Carlo Mazzone (centre) has passed away.

Italian football lost one of its most popular figures on Saturday after Carlo Mazzone died aged 86.

Matches across Italy will begin with a minute’s silence this weekend in honour of the former Roma, Napoli and Brescia manager.

“We say goodbye to a true icon of Italian football,” said Italian football federation president Gabriele Gravina.

After finishing an unglamourous playing career in the late 1960s Mazzone managed a record 792 matches in Serie A over nearly four decades, taking charge of 15 clubs and never winning a single major trophy.

But despite his lack of silverware Mazzone was a well-respected coach who had a larger-than-life presence in the dugout.
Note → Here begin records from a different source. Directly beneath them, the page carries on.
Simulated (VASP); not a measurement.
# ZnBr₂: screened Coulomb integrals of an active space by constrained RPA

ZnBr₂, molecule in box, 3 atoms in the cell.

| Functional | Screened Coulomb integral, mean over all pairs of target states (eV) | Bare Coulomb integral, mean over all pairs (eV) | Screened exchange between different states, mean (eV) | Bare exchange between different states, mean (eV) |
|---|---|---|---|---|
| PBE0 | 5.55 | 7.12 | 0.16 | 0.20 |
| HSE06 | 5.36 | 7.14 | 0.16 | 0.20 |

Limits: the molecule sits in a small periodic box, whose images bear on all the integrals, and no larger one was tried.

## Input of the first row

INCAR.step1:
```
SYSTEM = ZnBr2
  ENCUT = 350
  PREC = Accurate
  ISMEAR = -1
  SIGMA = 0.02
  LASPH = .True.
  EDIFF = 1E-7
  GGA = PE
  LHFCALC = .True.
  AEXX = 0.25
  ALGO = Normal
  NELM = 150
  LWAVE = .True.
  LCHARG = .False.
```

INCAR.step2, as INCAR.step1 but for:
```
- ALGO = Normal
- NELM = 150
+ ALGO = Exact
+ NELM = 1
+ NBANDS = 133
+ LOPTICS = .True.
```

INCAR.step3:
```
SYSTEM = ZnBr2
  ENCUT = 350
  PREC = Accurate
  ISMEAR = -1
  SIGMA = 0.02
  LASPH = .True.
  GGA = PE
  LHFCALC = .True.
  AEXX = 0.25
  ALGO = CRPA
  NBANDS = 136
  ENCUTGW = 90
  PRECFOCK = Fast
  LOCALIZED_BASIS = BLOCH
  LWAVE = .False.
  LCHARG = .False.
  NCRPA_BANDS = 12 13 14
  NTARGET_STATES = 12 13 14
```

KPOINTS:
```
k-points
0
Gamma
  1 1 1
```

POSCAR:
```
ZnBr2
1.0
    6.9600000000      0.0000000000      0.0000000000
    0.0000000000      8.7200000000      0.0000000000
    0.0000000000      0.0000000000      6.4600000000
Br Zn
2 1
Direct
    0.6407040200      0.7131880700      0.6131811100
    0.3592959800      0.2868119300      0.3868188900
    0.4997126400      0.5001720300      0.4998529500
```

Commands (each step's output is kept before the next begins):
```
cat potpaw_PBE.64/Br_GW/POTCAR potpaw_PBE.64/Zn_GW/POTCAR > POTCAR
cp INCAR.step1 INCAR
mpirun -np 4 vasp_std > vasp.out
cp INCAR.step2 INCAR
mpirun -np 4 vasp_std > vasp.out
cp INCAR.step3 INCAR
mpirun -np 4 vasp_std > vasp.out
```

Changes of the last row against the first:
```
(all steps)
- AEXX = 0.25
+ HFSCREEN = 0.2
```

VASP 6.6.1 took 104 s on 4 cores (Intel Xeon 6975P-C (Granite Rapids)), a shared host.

He was crucial to Francesco Totti becoming a Roma and Italy icon, guiding him into the first team in the early 1990s and acting as a father figure for the teenage attacker.

Mazzone also had a key role in the career of World Cup winning midfielder Andrea Pirlo.

In charge of Brescia when Pirlo was on loan there from Inter Milan in 2001, Mazzone shifted Pirlo from being a number 10 to being a deep-lying playmaker so as to play both him and Roberto Baggio at the same time.

In September 2001 Mazzone became infamous for charging from the home dugout at Brescia to the away end to launch a volley of abuse at Atalanta supporters.

Mazzone, already in his early 60s, had to put up with insults from the away supporters throughout one of Italy’s keenest-felt derbies.

But after Brescia levelled the match at 3-3 late on — thanks to a typically brilliant Baggio performance — he got his own back, shaking off his own assistants as he raced from the halfway line to the Atalanta fans.